However, when the amount of SiO₂ contained as an impurity in the silicon carbide material is low, the supplying amount of SiO becomes low, and therefore sintering based on the reaction equation (1) hardly proceeds even if the firing method using a firing jig paved with carbon particles and the like is used. As a result, the resulting silicon carbide based sintered body tends to have some problems in the quality as follows: pressure loss tends to be high; and bending strength tends to be weak.

In the method for manufacturing a porous silicon carbide body according to the embodiments of the present invention, as a jig for firing a silicon carbide based material, which may make it possible to steadily supply SiO into the firing system, is used during firing of a silicon carbide based molded body, it may become easier to manufacture a porous silicon carbide body which has been certainly sintered.
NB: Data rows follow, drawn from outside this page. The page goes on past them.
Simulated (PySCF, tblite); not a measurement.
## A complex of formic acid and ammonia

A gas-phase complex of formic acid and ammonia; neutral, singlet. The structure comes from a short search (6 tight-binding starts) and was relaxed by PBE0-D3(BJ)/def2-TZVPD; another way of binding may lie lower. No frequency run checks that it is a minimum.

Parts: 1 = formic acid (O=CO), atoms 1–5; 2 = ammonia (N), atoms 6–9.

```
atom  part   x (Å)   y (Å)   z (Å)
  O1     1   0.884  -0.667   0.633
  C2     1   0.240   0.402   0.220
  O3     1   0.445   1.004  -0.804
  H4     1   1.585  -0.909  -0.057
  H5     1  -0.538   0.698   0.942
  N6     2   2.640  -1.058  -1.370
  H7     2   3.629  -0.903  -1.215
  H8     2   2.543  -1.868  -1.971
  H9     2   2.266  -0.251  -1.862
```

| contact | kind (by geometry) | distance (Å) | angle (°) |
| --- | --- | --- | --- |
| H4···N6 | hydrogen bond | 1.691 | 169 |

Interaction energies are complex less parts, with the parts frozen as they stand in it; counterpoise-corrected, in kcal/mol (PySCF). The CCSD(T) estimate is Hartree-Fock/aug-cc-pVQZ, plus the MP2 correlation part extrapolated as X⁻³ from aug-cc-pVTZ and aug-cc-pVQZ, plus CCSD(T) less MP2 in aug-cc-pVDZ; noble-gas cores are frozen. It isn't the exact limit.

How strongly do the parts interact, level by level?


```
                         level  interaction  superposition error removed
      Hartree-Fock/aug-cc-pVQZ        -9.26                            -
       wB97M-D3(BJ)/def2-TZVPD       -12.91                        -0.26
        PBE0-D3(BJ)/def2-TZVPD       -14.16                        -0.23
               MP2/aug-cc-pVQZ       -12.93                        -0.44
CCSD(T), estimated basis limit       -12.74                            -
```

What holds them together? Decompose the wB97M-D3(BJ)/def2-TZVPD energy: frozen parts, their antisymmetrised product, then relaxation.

Application of the porous silicon carbide body thus obtained is not particular limited, and it may be used in a variety of applications. For example, it may be used as a member constituting a catalyst supporting body, a member constituting a ceramic filter, and the like.

Here, in the case where the obtained porous silicon carbide body is used as a ceramic filter, with regard to the pore diameter of the obtained porous silicon carbide body, the lower limit value is desirably about 1 μm, and more desirably about 5 μm, while the upper limit value is desirably about 100 μm, and more desirably about 50 μm. With regard to the porosity, the desirable lower limit value is about 20%, and the desirable upper limit value is about 80%. In the case where the pore diameter and the porosity are in the above-mentioned range, it may become easier to suitably use the porous silicon carbide body obtained by the method for manufacturing the porous silicon carbide body according to the embodiments of the present invention as a ceramic filter.

EXAMPLES

The following description will discuss the present invention in detail by means of examples; however, the present invention is not intended to be limited by these examples.

Examples 1 to 19

The following method was carried out to manufacture a jig for firing a silicon carbide based material on which a SiO source layer using hydridopolycarbosilane was formed.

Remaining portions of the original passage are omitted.